Case Law Glob. Freight, Inc. v. Tremell

Glob. Freight, Inc. v. Tremell

Document Cited Authorities (27) Cited in Related

Daniel Randazzo, Rochester Hills, MI, for Plaintiff.

Kyle Patrick Murphy, All Law PLLC, Southfield, MI, for Defendant.

OPINION AND ORDER GRANTING IN PART PLAINTIFF'S MOTION FOR SUMMARY JUDGMENT (ECF No. 17) and GRANTING IN PART PLAINTIFF'S MOTION FOR SANCTIONS (ECF No. 21)

Anthony P. Patti, UNITED STATES MAGISTRATE JUDGE

I. OPINION:

A. Background

Global Freight initiated this lawsuit in state court on January 15, 2021 ([Case No. 2021-185785-CB (Oakland County)]), pleading claims for: (I) breach of contract to the tune of $137,806.20 (ECF No. 1-1, ¶¶ 4-14); and, (II) conversion to the tune of $7,570.50 (id., ¶¶ 15-20). On June 7, 2021, Tremell removed the lawsuit to this Court. (ECF No. 1.) On June 14, 2021, Tremell filed his answer (ECF No. 2), and, on the following day, he filed a counter-complaint, which sets forth causes of action based on the Fair Labor Standards Act (FLSA), fraud, wage and hour violations, and overtime violations. (ECF No. 3.) He attached his supporting, identical declaration to each of these pleadings. (ECF Nos. 2-2 and 3-4.)

B. Instant Motions

Currently before the Court are: (1) Plaintiff's January 14, 2022 motion for summary judgment as to Defendant's counter-complaint (ECF No. 17), which the Court has effectively deemed unopposed after striking the response brief (ECF No. 25) for being over four months late without explanation or a showing of excusable neglect, in violation of Fed. R. Civ. P. 6(b)(1)(B) and E.D. Mich. LR 7.1(e)(1)(B) (see July 7, 2022 Text-Only Order);1 and, (2) Plaintiff's March 17, 2022 motion for sanctions (ECF No. 21), regarding which Defendant has filed a response (ECF No. 22) and Plaintiff has filed a reply (ECF No. 23).

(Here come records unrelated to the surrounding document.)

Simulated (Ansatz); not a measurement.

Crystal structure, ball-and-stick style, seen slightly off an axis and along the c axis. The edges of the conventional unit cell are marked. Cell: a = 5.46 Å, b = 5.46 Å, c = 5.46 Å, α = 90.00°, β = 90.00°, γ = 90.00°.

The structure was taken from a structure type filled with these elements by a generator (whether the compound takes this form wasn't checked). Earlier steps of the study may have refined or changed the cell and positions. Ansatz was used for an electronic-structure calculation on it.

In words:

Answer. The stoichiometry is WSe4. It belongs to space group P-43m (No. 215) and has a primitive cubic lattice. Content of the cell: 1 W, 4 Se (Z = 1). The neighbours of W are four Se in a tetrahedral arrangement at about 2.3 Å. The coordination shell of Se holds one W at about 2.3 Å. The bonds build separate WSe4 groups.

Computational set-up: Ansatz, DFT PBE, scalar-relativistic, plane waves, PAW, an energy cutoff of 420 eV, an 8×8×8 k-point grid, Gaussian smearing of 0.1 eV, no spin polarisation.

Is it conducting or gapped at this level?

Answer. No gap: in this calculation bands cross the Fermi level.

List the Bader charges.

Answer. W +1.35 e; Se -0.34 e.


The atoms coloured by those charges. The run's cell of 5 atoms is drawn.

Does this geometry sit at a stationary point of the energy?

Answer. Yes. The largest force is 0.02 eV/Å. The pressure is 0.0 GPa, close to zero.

A hearing was held regarding both motions on July 12, 2022, at which counsel for both parties (Attorneys Daniel Randazzo and Kyle Patrick Murphy) appeared, "although the latter was 35 minutes tardy, admittedly because Mr. Murphy [defense counsel] had not read the Court's written notice of hearing, which [was] all the more dumfounding because the stakes were so high, including one dispositive motion and one for sanctions against his client." (ECF No. 27, PageID.296.) Per the Court's post-hearing, interim order, each side has filed a supplemental brief. (ECF Nos. 27-29.)

C. Standards

1. Summary Judgment

Under Federal Rule of Civil Procedure 56, "[t]he court shall grant summary judgment if the movant shows that there is no genuine dispute as to any material fact and the movant is entitled to judgment as a matter of law." Fed. R. Civ. P. 56(a). A fact is material if it might affect the outcome of the case under governing law. Anderson v. Liberty Lobby, Inc., 477 U.S. 242, 249, 106 S.Ct. 2505, 91 L.Ed.2d 202 (1986). The Court "views the evidence, all facts, and any inferences that may be drawn from the facts in the light most favorable to the nonmoving party." Pure Tech Sys., Inc. v. Mt. Hawley Ins. Co., 95 F. App'x 132, 135 (6th Cir. 2004) (internal citations omitted).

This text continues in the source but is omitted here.